A U.N. telecommunications agency is pushing back against concerns of U.S. activists, lawmakers and journalists that the governments of China, Russia and some Middle Eastern countries could use the agency to impose new global Internet regulations permitting international censorship, snooping and potential taxation of Internet traffic.
The agency in question, the International Telecommunications Union, is in charge of a summit scheduled for Dubai in December where representatives from the 193 countries that make up the U.N. are set to meet to revise a 1988 treaty on global telephone service regulations.
An ITU representative flatly denied to TPM that the agency was making or permitting an international Internet governance power grab.
“I’d be surprised if you could find anything that would support these sorts of allegations,” said Sarah Parkes, the ITU’s chief of media relations and public information, in a telephone interview with TPM, “Internet governance is not an issue at this conference. Some of it will concern things like exchange, routing and roaming rates.”

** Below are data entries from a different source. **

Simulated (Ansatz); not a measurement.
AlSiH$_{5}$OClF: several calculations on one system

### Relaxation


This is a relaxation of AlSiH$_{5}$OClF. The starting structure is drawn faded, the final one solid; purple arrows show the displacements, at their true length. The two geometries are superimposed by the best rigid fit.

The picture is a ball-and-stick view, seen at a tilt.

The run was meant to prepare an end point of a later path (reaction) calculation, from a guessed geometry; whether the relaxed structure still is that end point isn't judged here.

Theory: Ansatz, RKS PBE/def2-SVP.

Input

The ITU itself doesn’t have any official opinion on any of these issues, Parkes told TPM, because it sees its role merely as the organizer of the conference, known as the World Conference on International Telecommunications (WCIT-12), acting as the facilitator and coordinator of an international discussion about how telecommunications should work around the globe.
Each nation in the ITU gets the opportunity to submit its own proposed updates to the 1988 treaty at the WCIT, but none of the updates go into effect unless there is broad consensus from the rest of the participating nations.
“Even a handful of dissenters is enough to stop proposals from going through,” Parkes explained.
There is no official “voting,” process, but rather a debate and discussion, in which members attempt to persuade others of their positions, according to Parkes.
“We’re very proud that we don’t go to a vote,” Parkes told TPM, “Voting on anything [at the ITU] takes about four hours, so there is a strong disincentive to vote. It’s much quicker to try and find agreement through discussion.”
But exactly how the members could agree to revise the treaty — and how much of the revisions will pertain to the Internet — remain open questions, given the fact that the ITU restricts access to its proposal documents to member governments, private companies, and academic institutions, who pay a membership fees.
A host of proposed treaty updates have been leaked to the public in the past few weeks on a website called WCITLeaks.org, and several of them — specifically proposals from Russia, China and “the Arab States,” — have raised alarm bells among WCITLeaks.org’s libertarian co-founders and American media excecutive L. Gordon Corvitz, who wrote a Wall Street Journal editorial criticizing the proposals.
Parkes said she found the website WCITLeaks.org “very amusing,” but said that the ITU had no official response to the website’s existence.
The leaked documents also indicate that the U.S. delegation to the ITU is unhappy with several of the proposals — including proposals that would add language about “cybersecurity” and “spam” to the ITU treaty — which the U.S. delegation and advocates worry could be used as a basis for Internet censorship.
After U.S. House lawmakers on both sides of the aisle blasted such proposals during a hearing in May, Rep. Mary Bono Mack (R-CA) introduced a resolution encouraging U.S. delegates to “promote a global Internet free from government control and preserve and advance the successful multi-stakeholder model that governs the Internet today.” The House is expected to consider the resolution on Wednesday.
But the ITU itself treats all of the proposals neutrally, Parkes maintained.
“We think its healthy that people have the ability to raise whatever points they want to raise in a very open way,” Parkes said. “This is part of the democratic process, letting the delegations discuss anything they want to. We wouldn’t see and I don’t think the delegations would see it as a desirable element for us to say ‘you’re not allowed to raise these specific issues.'”
That said, Parkes said that given the alarm expressed by U.S. lawmakers, advocates and media reports, the ITU itself was attempting to do a better job in explaining its role to the public.
“I think what we need to do and are doing is to communicate better,” Parkes admitted. “That would be the best way to put everyone’s minds at rest.”
As part of that effort, the ITU on June 14 put out a “background brief,” explaining its role heading into the December WCIT conference in Dubai. Parkes said that more background documents would follow, including one set to be published on Thursday.
The ITU, a relatively obscure organization founded in 1865 to coordinate standards for the telegraph system around the world, put itself into the world spotlight by calling for international cooperation on cybersecurity issues following the discovery in late May of the Flame information-stealing malware on computers in the Middle East, nominally Iran.